It’s an unlikely topic for such a warm hearted film. Based on an article written by poet and journalist Mark O’Brien about his experience of wanting to have his first sexual experience. Severely incapacitated by childhood polio, and confined to an iron lung for all but 3 or 4 hours a day, when he could be wheeled around town on a mobile gurney, he achieves his ambition with the help of a sexual surrogate.
Because of his extreme immobility he has to rely on the assistance of his carers, and because of his religious faith he needs the counsel of his priest to achieve his objective. And it is Mark’s relationships with each of these people that brings the heart to the movie.

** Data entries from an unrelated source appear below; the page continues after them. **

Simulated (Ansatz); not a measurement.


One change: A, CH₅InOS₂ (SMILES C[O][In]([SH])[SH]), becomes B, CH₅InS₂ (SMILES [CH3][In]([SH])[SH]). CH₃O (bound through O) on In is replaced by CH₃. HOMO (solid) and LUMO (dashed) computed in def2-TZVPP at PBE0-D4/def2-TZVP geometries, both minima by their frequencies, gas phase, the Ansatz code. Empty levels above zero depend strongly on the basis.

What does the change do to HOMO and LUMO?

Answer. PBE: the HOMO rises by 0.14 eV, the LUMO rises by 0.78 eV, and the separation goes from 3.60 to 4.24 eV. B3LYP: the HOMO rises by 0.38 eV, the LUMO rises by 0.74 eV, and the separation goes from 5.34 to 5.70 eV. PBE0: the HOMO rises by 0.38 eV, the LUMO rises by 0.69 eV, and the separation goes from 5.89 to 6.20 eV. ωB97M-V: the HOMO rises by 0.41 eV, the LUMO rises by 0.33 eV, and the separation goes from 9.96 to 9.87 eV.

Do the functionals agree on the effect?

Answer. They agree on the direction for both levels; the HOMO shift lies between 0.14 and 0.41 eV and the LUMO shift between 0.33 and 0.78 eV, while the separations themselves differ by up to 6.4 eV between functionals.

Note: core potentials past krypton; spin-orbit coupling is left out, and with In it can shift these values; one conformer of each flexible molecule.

Helen Hunt, as the surrogate, has been nominated for an Oscar, and she is indeed good, imbuing her character with a straight forward kindness, and an unembarrassed approach to teaching the mechanics of sex, but it is John Hawkes, as the paralysed writer whose performance is at the centre of the film. He spends the entire movie in a prone position, able to move only his face and head, and that to turn comfortably in only one direction. I wanted to turn my own head sideways to try to see his face the right way up, so that I could recognise him as the same actor who had played such disturbing characters in Winter’s Bone and Martha Marcy May Marlene.
There are moments of gentle humour, in Mark’s exchanges with his sympathetic and trendy priest, who in William H Macy’s performance, has a hint of regret and envy in his eyes as he endorses the idea of sex outside marriage and when hearing about Mark’s tender encounters with the surrogate. And the straight faced Chinese American carer who takes him to his ‘appointments’ and deflects the attention of an inquisitive hotel receptionist by telling him exactly what was happening in the room they had rented by the hour, knowing she won’t be believed, was joyously entertaining. But it is the search for affection which is the heart of the film, and it reaffirms the notion that it can be found by everyone in the most unexpected places.
It’s a feel good film about kind people, and all the better for that.